Stephen Jaeger’s L282 Lotus White ’67 Beetle

Franken Fritz lives. On a Saturday morning a couple of years back, my daughter and I rigged up some chains and pulleys in the garage and safely lowered the newly rebuilt, 220 pound, engine from its stand onto a furniture dolly. After another 8 hours of banging and swearing, those four lugs found their place and the engine was installed. Unbelievably, after just four cranks of the starter, he fired up and Fritz was reborn!

It took a year and half of painstakingly rebuilding the engine to bring him back to life and even longer to make him the VW Beetle he wants to be. But now FF is ready for his debut. Over the last four years I have painstakingly followed directions and advice from books, the Internet, YouTube videos, The Samba and, most importantly all the VW “nutcases” out there – especially Jay Salser and Eric Shoemaker – who have graciously shared their wisdom.

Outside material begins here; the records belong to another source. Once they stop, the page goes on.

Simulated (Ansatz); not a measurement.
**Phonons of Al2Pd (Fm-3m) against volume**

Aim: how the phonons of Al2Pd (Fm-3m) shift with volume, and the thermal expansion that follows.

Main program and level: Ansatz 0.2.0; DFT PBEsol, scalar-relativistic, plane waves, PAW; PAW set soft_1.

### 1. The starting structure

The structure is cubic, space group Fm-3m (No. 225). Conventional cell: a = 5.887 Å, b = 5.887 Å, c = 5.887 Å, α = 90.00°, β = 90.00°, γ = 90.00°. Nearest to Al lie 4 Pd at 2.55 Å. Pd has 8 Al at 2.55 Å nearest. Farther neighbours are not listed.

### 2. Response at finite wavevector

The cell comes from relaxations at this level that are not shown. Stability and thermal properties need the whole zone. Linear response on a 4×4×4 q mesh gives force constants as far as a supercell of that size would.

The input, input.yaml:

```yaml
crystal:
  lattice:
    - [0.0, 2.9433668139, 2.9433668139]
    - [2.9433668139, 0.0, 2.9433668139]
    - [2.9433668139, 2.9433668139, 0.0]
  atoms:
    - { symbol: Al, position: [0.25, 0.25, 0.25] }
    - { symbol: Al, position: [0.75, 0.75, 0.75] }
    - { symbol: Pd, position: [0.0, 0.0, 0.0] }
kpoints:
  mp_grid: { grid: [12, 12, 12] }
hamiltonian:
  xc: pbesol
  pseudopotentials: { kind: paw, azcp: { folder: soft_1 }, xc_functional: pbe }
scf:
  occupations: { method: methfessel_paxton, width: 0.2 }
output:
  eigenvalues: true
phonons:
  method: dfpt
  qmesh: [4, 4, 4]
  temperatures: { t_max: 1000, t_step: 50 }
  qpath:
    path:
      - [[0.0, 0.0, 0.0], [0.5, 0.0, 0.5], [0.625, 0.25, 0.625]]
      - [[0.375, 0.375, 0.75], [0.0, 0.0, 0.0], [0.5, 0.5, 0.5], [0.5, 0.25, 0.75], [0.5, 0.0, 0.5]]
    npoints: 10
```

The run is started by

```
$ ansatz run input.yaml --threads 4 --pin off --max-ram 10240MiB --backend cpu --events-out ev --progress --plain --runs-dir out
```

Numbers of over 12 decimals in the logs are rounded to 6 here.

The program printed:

I’m not sure how much of FF was original – probably just the body and chassis – but I have endeavored to try and restore him to his original stock glory.

There was much to do:

  • I rebuilt the wiper motor. Twice. It works. And yes, even the pneumatic window washer works!
  • I refurbished and repainted an original oil-bath air cleaner.
  • I secured heater boxes and a proper muffler. I can now get heat in the morning…after about a 30 minute drive!
  • I puttied, sanded, puttied, sanded, and painted a stock steering wheel back to health.
  • I installed a nicely refurbished bellow-type thermostat and fan vane controls.
  • I put in a proper glove box, passengers straps, rear seatbelts, and three point seatbelts in front. (Many thanks to Joy, Gary, and “Monica” for their visit and installation advice.)
  • I installed new carpet.
  • I bought an original Sapphire V radio courtesy of Eric Shoemaker. I now have all the baseball games and talk radio that the AM band provides.
  • I replaced rubber in numerous places. Too much to count. (If anyone wants to know how to really put in those new door window seals, I know the installation secrets earned through many hours of banged knuckles, scratched paint, and filthy language.)
  • I restored and repainted the Z bar system.
  • I rebuilt the door handles. (Yeah, that pesky pin was gone.)
  • I rustled up the proper backup lights.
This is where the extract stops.